At a religious freedom conference for Latter-day Saints in the Dallas and Fort Worth areas, Elder Dallin H. Oaks encouraged members to get involved “in a constructive way in the vital contest for religious freedom.” Emphasizing messages he has shared previously, he counseled local Mormons to seek a cease-fire in the culture wars and to employ a “fairness for all” approach in defending religious freedom because our pluralistic world requires we “live peacefully” with each other.
Elder Oaks, a member of the Quorum of the Twelve Apostles of The Church of Jesus Christ of Latter-day Saints, was joined by Church general counsel Elder Lance B. Wickman and Elder Von G. Keetch of the Seventy. Their comments at this regional religious freedom conference (the first of its kind) coincide with the creation of a religious freedom page on LDS.org.
Although religious freedom may seem a subject more fit for those with law and political science degrees, Elder Oaks said “literally everyone, from kindergarten children through the ranks of professionals and mothers and fathers and friends and neighbors can and should understand what religious freedom is and why it is important.”
Elder Wickman recited a brief history of the struggle that was the creation of the United States Constitution, and he reminded Mormons that in addition to belonging to a church they are also citizens. It is “we the people” who are to “do the hard work of citizenship that is necessary to protect and preserve rights so painfully established” in America, he said.
Like Elder Oaks, Elder Wickman urged Latter-day Saints to actively participate in today’s religious freedom discussions. He said the most important freedoms to protect are “those that relate to private and ecclesiastical contexts, or are part of the rights of all citizens.” Other freedoms, such as “those that relate to commercial and governmental settings will of necessity require greater pragmatism and compromise.”

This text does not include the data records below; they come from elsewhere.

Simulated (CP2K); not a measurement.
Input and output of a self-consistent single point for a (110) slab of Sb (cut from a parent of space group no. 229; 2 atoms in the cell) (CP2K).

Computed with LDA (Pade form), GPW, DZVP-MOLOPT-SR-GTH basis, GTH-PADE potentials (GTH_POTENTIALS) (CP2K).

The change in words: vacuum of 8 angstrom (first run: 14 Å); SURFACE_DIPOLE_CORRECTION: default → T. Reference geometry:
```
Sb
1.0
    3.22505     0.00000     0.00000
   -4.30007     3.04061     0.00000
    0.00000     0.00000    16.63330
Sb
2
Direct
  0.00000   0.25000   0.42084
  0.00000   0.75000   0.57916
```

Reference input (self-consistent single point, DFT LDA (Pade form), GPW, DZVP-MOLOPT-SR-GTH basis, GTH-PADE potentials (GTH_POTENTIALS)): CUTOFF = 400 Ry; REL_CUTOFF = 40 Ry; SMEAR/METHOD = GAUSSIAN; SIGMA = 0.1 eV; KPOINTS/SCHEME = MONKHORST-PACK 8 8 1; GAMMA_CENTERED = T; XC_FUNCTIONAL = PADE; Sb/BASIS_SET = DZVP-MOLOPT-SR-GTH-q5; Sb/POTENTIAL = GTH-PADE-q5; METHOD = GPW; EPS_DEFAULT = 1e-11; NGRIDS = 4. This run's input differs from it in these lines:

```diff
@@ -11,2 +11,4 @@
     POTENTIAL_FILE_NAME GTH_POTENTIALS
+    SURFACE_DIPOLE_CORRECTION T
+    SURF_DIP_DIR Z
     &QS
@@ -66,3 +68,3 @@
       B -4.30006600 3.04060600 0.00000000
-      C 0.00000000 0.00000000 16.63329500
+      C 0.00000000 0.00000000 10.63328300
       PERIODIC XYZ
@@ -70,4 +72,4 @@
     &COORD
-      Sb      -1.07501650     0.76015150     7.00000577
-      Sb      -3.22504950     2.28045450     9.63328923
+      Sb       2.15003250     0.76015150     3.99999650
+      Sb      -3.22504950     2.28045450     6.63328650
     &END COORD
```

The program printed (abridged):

Elder Wickman encouraged Church members to get involved in the religious freedom discussion because “the days are long past — if indeed they ever really existed — when we can lead narrow, provincial lives merely as ‘saints,’ focused only on our families and our local Church congregations.”
Engaging in the hard work of dialogue with our neighbors requires both tolerance and a firm understanding of truth, Elder Oaks said. He reminded Latter-day Saints that “respect or tolerance for the opinions or behavior of others is only one side of a two-sided coin. The other side is always what is true. The coin of tolerance must never be used without being conscious of both sides.”
Commenting on this analogy, Elder Keetch asked members to consider “how you can best firmly teach and defend the doctrine of the gospel of Jesus Christ, while at the same time showing love, kindness and understanding to a person who may not accept that doctrine.”
Other conference participants included Alexander Dushku and Matthew Richards (both of whom are attorneys in Salt Lake City) and Hannah Smith, senior counsel at the Becket Fund for Religious Liberty in Washington.